September 25, 2006

The Making Of A Man

I don't even know how to categorize this story. It isn't a news story in the sense I usually think of it. Neither is it exactly an education story. It certainly doesn't qualify as entertainment, where I usually put sports stories. And it is something more than a religion or race peace. It is all of those -- and something more.

It is a story that moves the human heart, if one's soul has not been completely deadened.

It is a story to make one weep with joy, with sadness, and with hope.

It is the story of how one life can be changed, and how the acts of love and kindness that do so change all involved.

It is the story of Michael Oher.

When the file on Michael Oher from the Memphis City Schools hit his desk in the summer of 2002, Steve Simpson, the principal of Briarcrest Christian School, was frankly incredulous. The boy, now 16, had a measured I.Q. of 80, which put him in mankind’s ninth percentile. An aptitude test he took in eighth grade measured his “ability to learn” and placed him in the sixth percentile. The numbers looked like misprints: in a rich white private school like Briarcrest, you never saw single-digit numbers under the column marked “percentile.” Of course, logically, you knew such people must exist; for someone to be in the 99th percentile, someone else had to be in the first. But you didn’t expect to meet them at the Briarcrest Christian School. Academically, Briarcrest might not be the most ambitious school. It spent more time and energy directing its students to Jesus Christ than to Harvard. But the students all went on to college. And they all had at least an average I.Q.

In his first nine years of school, Michael Oher was enrolled in 11 different institutions, and that included a gap of 18 months, around age 10, when he apparently did not attend school at all. Either that or the public schools were so indifferent to his presence that they neglected to register it formally. Not that Oher actually showed up at the schools where he was enrolled. Even when he received credit for attending, he was sensationally absent: 46 days of a single term of his first-grade year, for instance. His first first-grade year, that is; Michael Oher repeated first grade. He repeated second grade, too. And yet the school system presented these early years as the most accomplished of his academic career. They claimed that right through the fourth grade he was performing at “grade level.” How could they know when, according to these transcripts, he hadn’t even attended the third grade?

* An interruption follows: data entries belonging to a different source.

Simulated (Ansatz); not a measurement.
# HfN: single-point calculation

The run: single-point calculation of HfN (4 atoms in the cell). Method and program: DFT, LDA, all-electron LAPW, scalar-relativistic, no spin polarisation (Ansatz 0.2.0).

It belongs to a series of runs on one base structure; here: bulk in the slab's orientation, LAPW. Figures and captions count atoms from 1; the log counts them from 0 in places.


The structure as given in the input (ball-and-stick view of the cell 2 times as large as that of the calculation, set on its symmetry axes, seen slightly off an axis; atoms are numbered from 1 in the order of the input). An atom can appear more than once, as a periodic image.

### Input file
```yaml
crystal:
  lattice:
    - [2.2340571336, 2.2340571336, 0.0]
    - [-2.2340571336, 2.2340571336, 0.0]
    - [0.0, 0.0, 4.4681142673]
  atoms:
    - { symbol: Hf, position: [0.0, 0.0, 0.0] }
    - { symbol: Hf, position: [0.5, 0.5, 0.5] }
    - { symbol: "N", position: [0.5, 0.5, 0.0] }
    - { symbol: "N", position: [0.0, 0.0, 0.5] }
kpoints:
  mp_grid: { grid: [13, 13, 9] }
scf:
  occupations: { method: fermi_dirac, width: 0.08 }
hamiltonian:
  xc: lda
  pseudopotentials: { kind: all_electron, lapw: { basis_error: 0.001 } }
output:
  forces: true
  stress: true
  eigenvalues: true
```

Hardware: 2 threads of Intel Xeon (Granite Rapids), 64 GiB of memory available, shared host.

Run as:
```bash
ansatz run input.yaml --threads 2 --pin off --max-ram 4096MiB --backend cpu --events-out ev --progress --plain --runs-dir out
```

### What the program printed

Simpson, who had spent 30-plus years in area public schools, including 29 in Memphis, knew what everyone who had even a brief brush with the Memphis public schools knew: they passed kids up to the next grade because they found it too much trouble to flunk them. They functioned as an assembly line churning out products never meant to be market-tested. At several schools, Michael Oher had been given F’s in reading his first term and C’s the second term, which allowed him to finish the school year with D’s — they were giving him grades just to get rid of him. And get rid of him they did: seldom did the child return to the school that passed him. The year before Simpson got his file, Michael Oher passed ninth grade at a high school called Westwood. According to his transcripts, he missed 50 days of school that year. Fifty days! At Briarcrest, the rule was that if a student misses 15 days of any class, he has to repeat the class no matter his grade. And yet Westwood had given Michael Oher just enough D’s to move him along. Even when you threw in the B in world geography, clearly a gift from the Westwood basketball coach who taught the class, the grade-point average the student would bring with him to Briarcrest began with a zero: 0.6.

If there was a less promising academic record, Simpson hadn’t seen it. Simpson guessed, rightly, that the Briarcrest Christian School hadn’t seen anything like Michael Oher either. Simpson and others in the Briarcrest community would eventually learn that Michael’s father had been shot and killed and tossed off a bridge, that his mother was addicted to crack cocaine and that his life experience was so narrow that he might as well have spent his first 16 years inside a closet. And yet here was his application, in the summer of 2002, courtesy of the Briarcrest football coach, Hugh Freeze, who offered with it this wildly implausible story: Big Mike, as he was called, was essentially homeless and so had made an art of sleeping on whatever floor the ghetto would provide for him. He crashed for a stretch on the floor of an inner-city character named Tony Henderson, who at nearly 400 pounds himself was known simply as Big Tony. Big Tony’s mom had died and as her dying wish asked Tony to enroll his son Steven Payne at a “Christian school.” Big Tony had figured that as long as he was taking Steven, he might as well take Big Mike, too.

A school took this boy in. So did a family. And with a lot of hard work and determination, they helped this young man overcome a bad start and make it to college.

And, incidentally, become an All-American football player.

I hope that one day we get this young man on our team down here in Houston. Not just because I believe he will help the Texans out with his talent.

But because I believe he will be an asset to our community, and an inspiration to my students.